The Building


The Hilliard Art Museum is a world-class building providing exhibition facilities designed to meet the highest standards in the museum industry. Visitors experience a complex series of naturally lit spaces, juxtaposed with precisely tuned exhibition galleries where the enjoyment and appreciation of art is the main attraction.

The new building, designed by Eskew Dumez Ripple, an architectural firm located in New Orleans, is a 33,000 square foot minimalist structure. It stands juxtaposed with the Museum's original building designed by noted Louisiana architect A. Hays Town. The building’s glass façade hovers above visitors entering the museum, reflecting in its surface the existing Hays Town Building and live oaks of the surrounding garden. Depending on position and time of day, the glass façade oscillates between opaque and transparent, and at night is rendered a deep blue by the cold cathode tubes located above the perforated metal ceilings. The dynamic juxtaposition of old and new architecture represented by the Museum's two structures is bridged by a 7,000 square foot plaza paved with Italian limestone, culminating in a dramatic 225 square foot water wall. The sleek 21st century building reflects the architecture of our time, utilizing steel, stone and glass.

A. Hays Town Building


Built in 1967 by A. Hays Town, A.I.A., (Class of 1922, b. June 17, 1903, Baton Rouge, Louisiana d. January 6, 2005) on donated property by Mr. and Mrs. Maurice Heymann. The University's original Art Center was designed after the 1812 Hermitage Plantation in Darrow, Louisiana. The building is completely surrounded by 24 Doric columns. Which were laid in the original Greek revival manner and made of pie-shaped bricks and covered with plaster, the traditional method of finished columns. The bricks were specially made and laid in a circle reducing by one at each third of the way up the column. This method called entasis produces a slight narrowing of the vertical column.

Originally the exterior was highlighted by the unusual pale pink color, an authentic reproduction of a color that was popular in the late eighteenth and early nineteenth centuries in colonial Louisiana and was used on many houses and public buildings. Made by crushing old brick and mixing the brick dust with the paint base. The softly glowing pink would fade to the desired color in a few years. The building is still referred to this day as the pink elephant by many.

The staircase railing, newel post, and 225,000 bricks were salvaged from Martin Hall; the University's administration building which was demolished in 1963 and replaced by a new building bearing the same name. Additional reused material included cypress flooring from an early New Orleans convent, and French slate tiles which entered into the port of New Orleans as ballast in sailing ships and were used for the original roofing.
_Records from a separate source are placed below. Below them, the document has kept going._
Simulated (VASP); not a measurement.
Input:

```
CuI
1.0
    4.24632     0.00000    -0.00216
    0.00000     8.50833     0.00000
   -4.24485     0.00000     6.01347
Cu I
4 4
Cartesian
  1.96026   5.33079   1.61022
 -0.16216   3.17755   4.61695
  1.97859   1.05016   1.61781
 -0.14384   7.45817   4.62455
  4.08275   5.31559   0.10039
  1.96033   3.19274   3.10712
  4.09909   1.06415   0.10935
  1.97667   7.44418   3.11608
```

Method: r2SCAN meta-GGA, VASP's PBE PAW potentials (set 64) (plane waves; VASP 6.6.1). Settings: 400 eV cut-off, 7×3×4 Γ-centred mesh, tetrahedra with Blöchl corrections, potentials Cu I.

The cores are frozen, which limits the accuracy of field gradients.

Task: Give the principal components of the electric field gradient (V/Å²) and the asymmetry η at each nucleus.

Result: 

Louisiana Cypress in the library room was finished in the traditional hand rubbed manner using a combination of lye, vinegar, and a final coating of beeswax. Hot beeswax applied to the traditional pattern brick flooring used in the building gave a permanent finish to the surface. The empire style sunburst motif on the library fireplace was hand carved by a local craftsman from Breaux Bridge, Louisiana. Craftsmen using wood and tin molds applied traditional plaster cornices on the first floor.